What makes the U.S. Soccer Development Academy's yearly fall Regional Showcase events particularly special is their hyper-focus on the top U-13 and U-14 players across the country. The event provides an early opportunity for players in the age groups to experience a professional showcase environment against teams they wouldn't normally face in their conference before they move up to the Academy's older age groups (U-15, U-16/17 and U-18/19) and begin competing in the Academy's marquee Winter Showcase and Summer Playoffs.

With last weekend's Central Showcase in the books, the national spotlight has shifted to the East Region, where 44 clubs and 88 teams have converged onto BB&T Soccer Park in Advance, North Carolina. Knowing that U.S. Soccer scouts, Technical Advisors, and Youth National Team coaches are watching every one of the facility's 11 full-sized grass fields, teams need little reminder of the highly competitive nature of the event.

For Academy Directors making the weekend-long commitment to join their U-13 and U-14 young professionals, the stage provides a unique opportunity they can't find anywhere else.

"This weekend our 17's, 19's and 15's are playing New York Red Bull and I thought about staying for those games," Philadelphia Union Academy Director Tommy Wilson said. "But I wanted to see our young ones and I wanted to see our coaches, how they deal with this environment. Because this is a high-performance environment and these situations on nice, big, grass fields against tops teams like New York City FC, I want to see how my young players react. I want to see how the staff reacts and that for me is absolutely vital. Not only am I here, our head of sports psychology is here, to watch our players. You start to see these situations develop and see how people handle them."

Also traveling down with his teams to take advantage of the benefits of attending as an Academy Director was New York Soccer Club Academy Director Christian Gonzalez.
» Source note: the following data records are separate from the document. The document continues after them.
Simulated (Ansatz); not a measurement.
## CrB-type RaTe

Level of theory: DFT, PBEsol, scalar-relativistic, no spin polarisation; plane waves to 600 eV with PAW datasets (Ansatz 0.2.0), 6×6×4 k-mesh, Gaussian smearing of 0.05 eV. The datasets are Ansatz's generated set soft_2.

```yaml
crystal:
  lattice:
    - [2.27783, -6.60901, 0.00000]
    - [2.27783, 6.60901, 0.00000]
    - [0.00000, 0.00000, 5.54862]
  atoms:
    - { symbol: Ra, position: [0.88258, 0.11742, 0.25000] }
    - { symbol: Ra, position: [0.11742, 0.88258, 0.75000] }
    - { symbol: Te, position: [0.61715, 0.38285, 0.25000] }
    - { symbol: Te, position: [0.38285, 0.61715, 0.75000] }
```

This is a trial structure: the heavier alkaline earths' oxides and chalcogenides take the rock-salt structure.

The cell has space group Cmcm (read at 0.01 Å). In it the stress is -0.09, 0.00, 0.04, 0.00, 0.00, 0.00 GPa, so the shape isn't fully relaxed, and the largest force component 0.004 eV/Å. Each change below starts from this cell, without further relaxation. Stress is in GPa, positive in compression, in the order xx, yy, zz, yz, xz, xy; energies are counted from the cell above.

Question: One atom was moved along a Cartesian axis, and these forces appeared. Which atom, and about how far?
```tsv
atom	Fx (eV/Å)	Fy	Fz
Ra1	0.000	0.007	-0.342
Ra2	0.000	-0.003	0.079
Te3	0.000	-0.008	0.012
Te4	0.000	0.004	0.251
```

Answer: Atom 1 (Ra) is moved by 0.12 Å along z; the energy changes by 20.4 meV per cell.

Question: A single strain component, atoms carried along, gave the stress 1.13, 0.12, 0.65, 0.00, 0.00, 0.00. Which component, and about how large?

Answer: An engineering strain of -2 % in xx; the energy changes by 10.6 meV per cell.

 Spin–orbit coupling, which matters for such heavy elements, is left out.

"I think the biggest value is my ability to support the team coaches in any way I can," Gonzalez said. "Today, I was able to take the team through our playing style principles in a video review session. Here, I am able to help our staff in any way I can, whether that's some paperwork or helping warm up the team. I think making myself available is really important to the coaching staff, that I'm right there with them. I'm able to spend a lot of time, together with my coaches, and talk about individual players and how they're doing, thoughts about where players might thrive in different positions, some of our training techniques and what maybe could be better. So we have a little bit of back and forth and by being here, we have the ability to give a little more feedback in a more focused way."

Since the U.S. Soccer Player Development Initiatives (PDIs) took effect on August 1, the birth-year registration mandate has meant that the majority of players participating across the U-13 (birth year 2005) and U-14 (birth year 2004) age groups are experiencing a world-class showcase environment for the first time. For Wilson, that opportunity comes with an understanding that as young professionals, his players actions are a representation of the club.

"We came down early and we prepared for this properly," Wilson said. "These are young professionals. These are our pros for the future. So we took the boys out for dinner last night and I remember I said to them, 'I'm looking at you now boys, not as young boys, but as young professionals. I want to see how you react in the restaurant, how you react in the hotel, how you behave on and off the field.' And I can remember some of the young ones, Derrick Jones, Austin Trusty and Anthony Fontana, who have signed first team contracts, I can remember them being in these environments, having to cope with being away from home, sharing rooms with maybe players you didn't really know that well. They experienced these pressurized environments where we're playing against the top teams in the nation. They benefited from it and I'm hoping our young ones here will benefit just the same."

Another aspect Academy Directors in attendance are able to capitalize on is the ability to scout other teams, benchmarking their club and individual players with the 1500 other players facing off. This benchmarking opportunity also provides a critical early identification opportunity for full Academy programs (U-12, U-13, U-14, U-15, U-16/17, U-18/19) like Wilson's Philadelphia Union, while top players from junior Academy programs (U-12, U-13, U-14) begin the process to find the best next step in their player-development pathway.

"Recruitment is vital for us," Wilson said. "Our Director of Talent Identification (Peter Pososki) is here, watching games. I spoke to him between the games and he gave me a report on one or two players. We've uncovered players here, previously, and I think that's fair. We don't steal players. We go in through the front door, we speak to the club, we say, 'we've got an environment that's got residency, that's got a pathway to the professional game. Would you like to join us?' And more often than not, they do. So we just open the dialogue with them. Some of the best players we have right now in our Academy, we've recruited from other clubs. Some of them, we've developed ourselves, and it's got to be a combination of that."

For Christian Gonzalez, bridging the gap for a player from a junior Academy club to full-Academy club is a no-brainer.

"We want what's best for our team and players," Gonzalez said. "Our job is to try to develop the players, to give them the best possible pathway to a first team, whether that be New York City FC or the National Team, and that's where we get the most gratification, when we see our players move on and thrive."

Regardless of which opportunities Academy Directors choose to take advantage of while attending their club's Regional Showcase, clearly those who attend are reaping the benefits.